On Tue, Oct 08, 2024, Ackerley Tng wrote:
Patrick Roy roypat@amazon.co.uk writes:
For the "non-CoCo with direct map entries removed" VMs that we at AWS are going for, we'd like a VM type with host-controlled in-place conversions which doesn't zero on transitions,
Hmm, your use case shouldn't need conversions _for KVM_, as there's no need for KVM to care if userspace or the guest _wants_ a page to be shared vs. private. Userspace is fully trusted to manage things; KVM simply reacts to the current state of things.
And more importantly, whether or not the direct map is zapped needs to be a property of the guest_memfd inode, i.e. can't be associated with a struct kvm. I forget who got volunteered to do the work, but we're going to need similar functionality for tracking the state of individual pages in a huge folio, as folio_mark_uptodate() is too coarse-grained. I.e. at some point, I expect that guest_memfd will make it easy-ish to determine whether or not the direct map has been obliterated.

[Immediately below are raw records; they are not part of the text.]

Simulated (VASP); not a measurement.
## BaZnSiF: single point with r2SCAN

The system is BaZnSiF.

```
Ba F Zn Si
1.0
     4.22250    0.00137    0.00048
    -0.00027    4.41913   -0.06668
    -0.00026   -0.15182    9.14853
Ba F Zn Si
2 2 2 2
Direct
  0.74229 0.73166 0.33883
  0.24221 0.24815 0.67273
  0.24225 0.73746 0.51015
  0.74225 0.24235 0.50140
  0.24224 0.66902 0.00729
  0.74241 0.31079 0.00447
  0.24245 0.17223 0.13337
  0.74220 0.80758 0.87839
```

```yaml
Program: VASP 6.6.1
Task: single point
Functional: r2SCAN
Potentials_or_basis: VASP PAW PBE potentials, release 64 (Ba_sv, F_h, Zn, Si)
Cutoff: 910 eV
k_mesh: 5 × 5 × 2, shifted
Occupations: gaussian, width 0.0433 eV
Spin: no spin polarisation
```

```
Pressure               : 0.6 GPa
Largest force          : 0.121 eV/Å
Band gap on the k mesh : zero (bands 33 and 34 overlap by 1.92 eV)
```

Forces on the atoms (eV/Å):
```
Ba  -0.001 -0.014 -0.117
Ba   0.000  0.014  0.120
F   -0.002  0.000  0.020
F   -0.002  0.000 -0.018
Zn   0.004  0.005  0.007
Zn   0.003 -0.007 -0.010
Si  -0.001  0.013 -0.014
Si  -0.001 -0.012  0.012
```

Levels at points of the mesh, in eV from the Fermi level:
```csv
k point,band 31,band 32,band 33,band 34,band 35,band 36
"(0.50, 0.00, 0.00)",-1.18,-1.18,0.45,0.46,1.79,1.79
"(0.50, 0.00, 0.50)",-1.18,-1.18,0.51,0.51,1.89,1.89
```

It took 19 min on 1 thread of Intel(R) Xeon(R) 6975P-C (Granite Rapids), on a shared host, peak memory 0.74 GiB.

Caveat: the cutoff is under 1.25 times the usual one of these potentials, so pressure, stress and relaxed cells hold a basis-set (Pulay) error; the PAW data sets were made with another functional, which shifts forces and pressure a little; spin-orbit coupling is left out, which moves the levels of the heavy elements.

The shared vs. private attributes tracking in KVM is still needed (I think), as it communicates what userspace _wants_, whereas he guest_memfd machinery will track what the state _is_.
so if KVM_X86_SW_PROTECTED_VM ends up zeroing, we'd need to add another new VM type for that.
Maybe we should sneak in a s/KVM_X86_SW_PROTECTED_VM/KVM_X86_SW_HARDENED_VM rename? The original thought behind "software protected VM" was to do a slow build of something akin to pKVM, but realistically I don't think that idea is going anywhere.
Alternatively, depending on how KVM accesses guest memory that's been removed from the direct map, another solution would be to allow "regular" VMs to bind memslots to guest_memfd, i.e. if the non-CoCo use case needs/wnats to bind all memory to guest_memfd, not just "private" mappings.
That's probably the biggest topic of discussion: how do we want to allow mapping guest_memfd into the guest, without direct map entries, but while still allowing KVM to access guest memory as needed, e.g. for shadow paging. One approach is your RFC, where KVM maps guest_memfd pfns on-demand.
Another (slightly crazy) approach would be use protection keys to provide the security properties that you want, while giving KVM (and userspace) a quick-and-easy override to access guest memory.
1. mmap() guest_memfd into userpace with RW protections 2. Configure PKRU to make guest_memfd memory inaccessible by default 3. Swizzle PKRU on-demand when intentionally accessing guest memory
It's essentially the same idea as SMAP+STAC/CLAC, just applied to guest memory instead of to usersepace memory.
The benefit of the PKRU approach is that there are no PTE modifications, and thus no TLB flushes, and only the CPU that is access guest memory gains temporary access. The big downside is that it would be limited to modern hardware, but that might be acceptable, especially if it simplifies KVM's implementation.
Somewhat related sidenote: For VMs that allow inplace conversions and do not zero, we do not need to zap the stage-2 mappings on memory attribute changes, right?
See above. I don't think conversions by toggling the shared/private flag in KVM's memory attributes is the right fit for your use case.